Mar 3, 2023 - News

Utah lawmakers water down Great Salt Lake measures

Animated illustration of a spigot with droplets of water falling.

Illustration: Aïda Amer/Axios

Utah lawmakers kicked off the legislative session in January with a promise to focus on the disappearing Great Salt Lake.

  • But many aggressive policies are likely to die on the vine when the session ends at midnight Friday.

What's happening: Lawmakers say they held back on "emergency" water-saving measures because of this winter's near-record snowfall.

  • "Mother Nature really helped us out," Sen. Scott Sandall (R-Tremonton) said in a news conference on Thursday. "We didn't have to pull that lever for emergency use."

Reality check: While the snow is helping Utah's dwindling reservoirs and lakes, one winter can't replace years of low water and rising temperatures.

Killed bills: Here are some of the measures that didn't make it to the governor's desk:

  • A resolution would have set a target lake depth 8 feet higher than the current level, but Senate Republicans blocked it in committee, saying the measure would make the lake too high of a priority.
  • A proposal to use $65 million to buy up water rights around the lake didn't get scheduled for debate.
  • Golf courses won't have to publicly report their water use after House Republicans opposed the requirement, complaining it would "shame" the golf industry.
  • A ban on grass lawns in new construction was removed from pending legislation that would also provide more cash incentives for homeowners to re-landscape with drought-tolerant plants and ban HOAs from requiring more than 50% plant cover.

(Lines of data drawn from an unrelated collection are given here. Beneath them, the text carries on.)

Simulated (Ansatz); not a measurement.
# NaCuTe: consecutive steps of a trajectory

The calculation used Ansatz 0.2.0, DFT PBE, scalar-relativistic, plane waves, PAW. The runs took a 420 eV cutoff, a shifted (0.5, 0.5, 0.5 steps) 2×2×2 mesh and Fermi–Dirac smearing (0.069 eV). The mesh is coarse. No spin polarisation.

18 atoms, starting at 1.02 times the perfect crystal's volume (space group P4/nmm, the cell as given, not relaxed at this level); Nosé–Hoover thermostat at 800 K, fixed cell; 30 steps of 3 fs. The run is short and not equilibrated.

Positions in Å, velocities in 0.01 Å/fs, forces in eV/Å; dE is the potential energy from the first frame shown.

What passed: Lawmakers budgeted $200 million to help farmers make their irrigation systems more efficient.

  • Of note: Agriculture uses 87% of Utah's water, according to an analysis by Utah State University.
  • A Great Salt Lake Commissioner will also be appointed to coordinate the state's water conservation strategies affecting the lake.

What we're watching: Other proposals were still pending as of Thursday afternoon.

  • HB538 would ban watering lawns during the cold season — October to April. But an amendment eliminated a requirement that water districts let the saved water flow into the Great Salt Lake, as researchers recommended.
  • HB513 would require brine mining companies to pay royalties for lake water they use and stop using water if the lake gets too salty for brine shrimp and brine flies to live in the southwest part of the lake.
  • HB349 would stop communities from building systems to reuse treated water that's already gone down residents' sink and shower drains — if the used water would otherwise flow into the Great Salt Lake.

The latest: The conservation group Save Our Great Salt Lake rallied Wednesday at the Capitol, demanding more ambitious water-saving goals and restrictions on development.